The configuration file is a Jena assembler description with added Eyeball vocabulary.

Eyeball is also configured by the location-mapping file etc/location-mapping.n3. The Eyeball jar contains copies of both the default config and the location mapper; these are used by default. You can provide your own etc/eyeball-config.n3 file earlier on your classpath or in your current directory; this config replaces the default. You may provide additional location-mapping files earlier on your classpath or in your current directory.

configuring schema names

To avoid having to quote schema names in full on the Eyeball command line, (collections of) schemas can be given short names.
[] eye:shortName shortNameLiteral
    ; eye:schema fullSchemaURL
    ...
    .
A shortname can name several schemas. The Eyeball delivery has the short names rdf, rdfs, owl, and dc for the corresponding schemas (and mirror versions of those schemas so that they don't need to be downloaded each time Eyeball is run.)

configuring inspectors

The inspectors that Eyeball runs over the model are specfied by eye:inspector properties of inspector resources. These resources are identified by eye:shortNames (supplied on the command line). Each such property value must be a plain string literal whose value is the full name of the Inspector class to load and run; see the Javadoc of Inspector for details.

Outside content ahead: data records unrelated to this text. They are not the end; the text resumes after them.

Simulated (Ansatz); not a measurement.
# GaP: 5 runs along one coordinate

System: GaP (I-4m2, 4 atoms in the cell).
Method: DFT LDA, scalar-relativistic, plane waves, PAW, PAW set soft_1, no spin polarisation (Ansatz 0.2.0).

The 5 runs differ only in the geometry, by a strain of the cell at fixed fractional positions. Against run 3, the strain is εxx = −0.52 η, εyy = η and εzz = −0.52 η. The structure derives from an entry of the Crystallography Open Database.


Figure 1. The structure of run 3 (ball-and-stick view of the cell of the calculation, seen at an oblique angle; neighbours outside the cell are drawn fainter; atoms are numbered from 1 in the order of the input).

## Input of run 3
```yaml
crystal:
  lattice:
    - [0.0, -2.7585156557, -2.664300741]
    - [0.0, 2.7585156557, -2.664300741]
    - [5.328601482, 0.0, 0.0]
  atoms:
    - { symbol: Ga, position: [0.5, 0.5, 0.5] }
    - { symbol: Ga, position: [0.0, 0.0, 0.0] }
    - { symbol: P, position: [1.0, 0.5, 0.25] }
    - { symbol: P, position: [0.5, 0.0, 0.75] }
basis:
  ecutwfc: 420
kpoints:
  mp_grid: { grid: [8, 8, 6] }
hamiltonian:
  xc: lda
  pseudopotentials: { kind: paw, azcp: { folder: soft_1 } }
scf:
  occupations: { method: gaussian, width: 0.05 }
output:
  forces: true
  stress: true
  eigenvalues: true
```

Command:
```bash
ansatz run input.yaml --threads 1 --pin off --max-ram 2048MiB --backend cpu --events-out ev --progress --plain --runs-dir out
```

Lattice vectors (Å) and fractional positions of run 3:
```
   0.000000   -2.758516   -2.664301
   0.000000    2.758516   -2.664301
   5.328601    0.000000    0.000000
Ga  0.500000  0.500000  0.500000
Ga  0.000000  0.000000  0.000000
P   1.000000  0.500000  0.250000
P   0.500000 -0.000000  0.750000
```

An inspector resource may refer to other inspector resources to include their inspectors, using either of the two properties eye:include or eye:includeByName. The value of an include property should be another inspector resource; the value of an includeByName property should be the shortName of an inspector resource.

[Two inspector resources may refer to each other, in which case they are equivalent.]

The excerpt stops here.